Tony Judt on the restrictions that came after 'the sexual revolution' and its consequences on the interactions between men and women
Since the 1970s, Americans assiduously avoid anything that might smack of harassment, even at the risk of forgoing promising friendships and the joys of flirtation. Like men of an earlier decade—though for very different reasons—they are preternaturally wary of missteps. I find this depressing. The Puritans had a sound theological basis for restricting their desires and those of others. But today’s conformists have no such story to tell.
Nevertheless, the anxieties of contemporary sexual relations offer occasional comic relief. When I was Humanities dean at NYU, a promising young professor was accused of improper advances by a graduate student in his department. He had apparently followed her into a supply closet and declared his feelings. Confronted, the professor confessed all, begging me not to tell his wife. My sympathies were divided: the young man had behaved foolishly, but there was no question of intimidation nor had he offered to trade grades for favors. All the same, he was censured. Indeed, his career was ruined—the department later denied him tenure because no women would take his courses. Meanwhile, his “victim” was offered the usual counseling.
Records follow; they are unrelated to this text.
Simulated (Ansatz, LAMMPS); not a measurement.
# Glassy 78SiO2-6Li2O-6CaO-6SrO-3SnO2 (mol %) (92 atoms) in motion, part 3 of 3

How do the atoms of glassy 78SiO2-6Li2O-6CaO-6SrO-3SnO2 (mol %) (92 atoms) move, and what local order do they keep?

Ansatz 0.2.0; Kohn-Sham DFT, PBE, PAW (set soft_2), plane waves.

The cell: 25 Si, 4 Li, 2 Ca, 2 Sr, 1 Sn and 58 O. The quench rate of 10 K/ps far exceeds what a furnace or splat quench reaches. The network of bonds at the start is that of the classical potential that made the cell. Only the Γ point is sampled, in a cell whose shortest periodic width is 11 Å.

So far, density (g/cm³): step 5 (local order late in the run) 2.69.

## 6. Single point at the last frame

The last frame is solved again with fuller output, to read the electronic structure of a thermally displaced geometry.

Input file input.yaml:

For some reason, I don't think that there was ever a sexual revolution. America is suffering from the fact that it has religionized both sex and gender more than any country in what some call condescendingly the modern world. Sexual harassment has nothing to do with sex, but solely with that conviction that some have that they are entitled to sex because of who they are, what they represent or whatever else. Judt is missing the point, by trivializing the issue in order to address the fact that to America, good sex is an oxymoron and therefore has to be cleaned and taken away from the environment where children, young people are learning.